Define a default namespace for use in XSL XPaths with xpath-default-namespace

JohnDoe picture JohnDoe · Jan 11, 2013 · Viewed 9k times · Source

I have this simple xml document:

<?xml version='1.0' encoding='UTF-8'?>
<registry xmlns="http://www.iana.org/assignments" id="character-sets">
     <registry id="character-sets-1">
       <record>
         <name>ANSI_X3.4-1968</name>
      </record>
     </registry>
</registry>

When I use this xsl I can extract the name:

<?xml version="1.0" encoding="UTF-8"?>
  <xsl:stylesheet xmlns:xsl="http://www.w3.org/1999/XSL/Transform" xmlns:my="http://www.iana.org/assignments" version="1.0">
  <xsl:template match="/my:registry">
      <xsl:copy-of select="//my:record/my:name"/>
  </xsl:template>
</xsl:stylesheet>

However, If I omit the namespace in the xsl xpath-selectors, I get no output:

<?xml version="1.0" encoding="UTF-8"?>
<xsl:stylesheet xmlns:xsl="http://www.w3.org/1999/XSL/Transform" xmlns:my="http://www.iana.org/assignments" xpath-default-namespace="http://www.iana.org/assignments" version="1.0">
  <xsl:template match="/registry">
       <xsl:copy-of select="//record/name"/>
  </xsl:template>
</xsl:stylesheet>

I thought xpath-default-namespace is meant to do the trick. What am I missing?

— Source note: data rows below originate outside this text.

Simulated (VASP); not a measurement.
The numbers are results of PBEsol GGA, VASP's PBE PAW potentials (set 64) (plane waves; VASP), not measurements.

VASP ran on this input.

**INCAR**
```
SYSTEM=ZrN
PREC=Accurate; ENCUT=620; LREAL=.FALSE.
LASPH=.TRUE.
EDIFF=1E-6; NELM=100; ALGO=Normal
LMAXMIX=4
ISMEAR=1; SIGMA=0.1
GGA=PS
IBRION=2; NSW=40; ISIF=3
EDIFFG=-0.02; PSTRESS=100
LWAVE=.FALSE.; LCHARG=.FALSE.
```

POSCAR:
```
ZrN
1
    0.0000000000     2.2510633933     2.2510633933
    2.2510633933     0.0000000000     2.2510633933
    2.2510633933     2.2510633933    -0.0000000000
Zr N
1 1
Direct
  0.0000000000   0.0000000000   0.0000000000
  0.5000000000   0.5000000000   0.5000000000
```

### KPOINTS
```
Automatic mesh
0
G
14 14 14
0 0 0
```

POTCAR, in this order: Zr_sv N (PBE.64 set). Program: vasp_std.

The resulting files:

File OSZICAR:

In case library versions are important I have

libexpat1 (>= 1.95.8)

libxerces-c3.1

libxml2 (>= 2.7.4)

libxslt1.1 (>= 1.1.25)

Answer

StuartLC picture StuartLC · Jan 11, 2013

Unfortunately xpath-default-namespace is an XSLT 2.0 feature. You'll need to repeat the namespace or alias it in your xpath in xslt 1.0

Reference : Jenni Tennison and IBM